In case you haven’t noticed, Reston stream restoration work is underway again. It is under way along several streams and gullies, this time in the Lake Anne area and north Reston after a several-year period of dormancy when its principal funding sources dried up — so to speak.
This major project, initiated in 2008, was intended to restore badly eroding streams which threaten our paths, roads, structures, and utilities as well as carrying untold tons of sedimentation into Reston lakes.
The project is a partnership of the Reston Association and a private firm, Wetland Studies and Solutions Inc (WSSI). The genius of this partnership is that through a special bank mechanism, WSSI is tapping funds deposited in the bank by land developers to compensate for wetlands they destroyed with new construction elsewhere. I understand that major chunks of funds came from deposits made to compensate for the construction of a runway at Dulles Airport, for example.
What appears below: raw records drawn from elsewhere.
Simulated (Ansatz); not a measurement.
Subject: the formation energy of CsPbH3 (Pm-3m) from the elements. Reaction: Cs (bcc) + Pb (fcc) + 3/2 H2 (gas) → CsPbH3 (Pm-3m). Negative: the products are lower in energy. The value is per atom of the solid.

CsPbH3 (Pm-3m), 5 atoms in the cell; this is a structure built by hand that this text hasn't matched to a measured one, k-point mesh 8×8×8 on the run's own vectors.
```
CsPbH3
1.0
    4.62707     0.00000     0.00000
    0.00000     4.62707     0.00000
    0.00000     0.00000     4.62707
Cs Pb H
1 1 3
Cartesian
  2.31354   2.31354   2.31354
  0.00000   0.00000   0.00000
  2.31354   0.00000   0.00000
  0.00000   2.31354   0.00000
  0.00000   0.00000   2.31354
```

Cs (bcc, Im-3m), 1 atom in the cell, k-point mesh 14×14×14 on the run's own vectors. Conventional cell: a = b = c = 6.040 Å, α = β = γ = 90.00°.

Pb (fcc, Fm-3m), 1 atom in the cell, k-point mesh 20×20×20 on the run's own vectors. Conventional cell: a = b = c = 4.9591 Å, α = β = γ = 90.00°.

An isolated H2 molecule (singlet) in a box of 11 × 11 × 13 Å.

In the last three years, funds became available again and new work was approved by the various regulatory agencies, including our own DRB, and subcontracted by WSSI. Work began on several new reaches and has already been completed in four or five, among them Hickory Cluster (see photos).
Go to the Reston Association website (www.reston.org) for descriptions work sites and maps. You might want to check out the ones in your neighborhood. By name, they are Wiehle North, Wiehle South, Hickory, Baron Cameron, Lake Anne East, Lake Anne West, Buttermilk, Tall Oaks, and Vantage. Taken together, the reaches total about 17,000 linear feet, just over three miles.
I have found it interesting to watch the progress of stream restoration — from the painful digging, tearing and tree removal to the hauling in and laying of huge stones to form new streambanks and pools to slow the flow of runoff. New, improved bridges are also built, like the one in Hickory Cluster actually designed by a cluster resident. Native trees are planted in abundance along the banks. Then, one has to wait for the trees and grasses to grow, and lastly for the critters who inhabit the streams to return after the disruption.
To see lovely products of nature’s healing, check out the streams in Snakeden and the Glade in south Reston. These re-engineered streams will be a special Reston legacy for a very long time.
So, how much does this all this cost? The answer is a lot! But it costs you and I nothing in terms of our Reston Association assessments because of the special partnership described above.
RA tells me that WSSI uses an average cost figure of $1,000 per linear foot of its restoration model. Thus, the first 9.5 miles cost about $50.16 million (9.5 miles = 50,160 linear feet X $1,000 = $50,160,000). The completed or approved sites in north Reston to date will cost another $17,058,000. So, the total cost of Stream Restoration so far is about a cool $67,218,000! As far as I know, since the funds are external (from a bank where developers deposit funds to offset their destruction of wetlands elsewhere), RA neither monitors expenditures nor judges the reasonableness of WSSI costs.
While the project indeed represents a very large investment, I for one believe it to have tremendous long-term value to our community in controlling erosion and its damage, and to the beauty of our watersheds.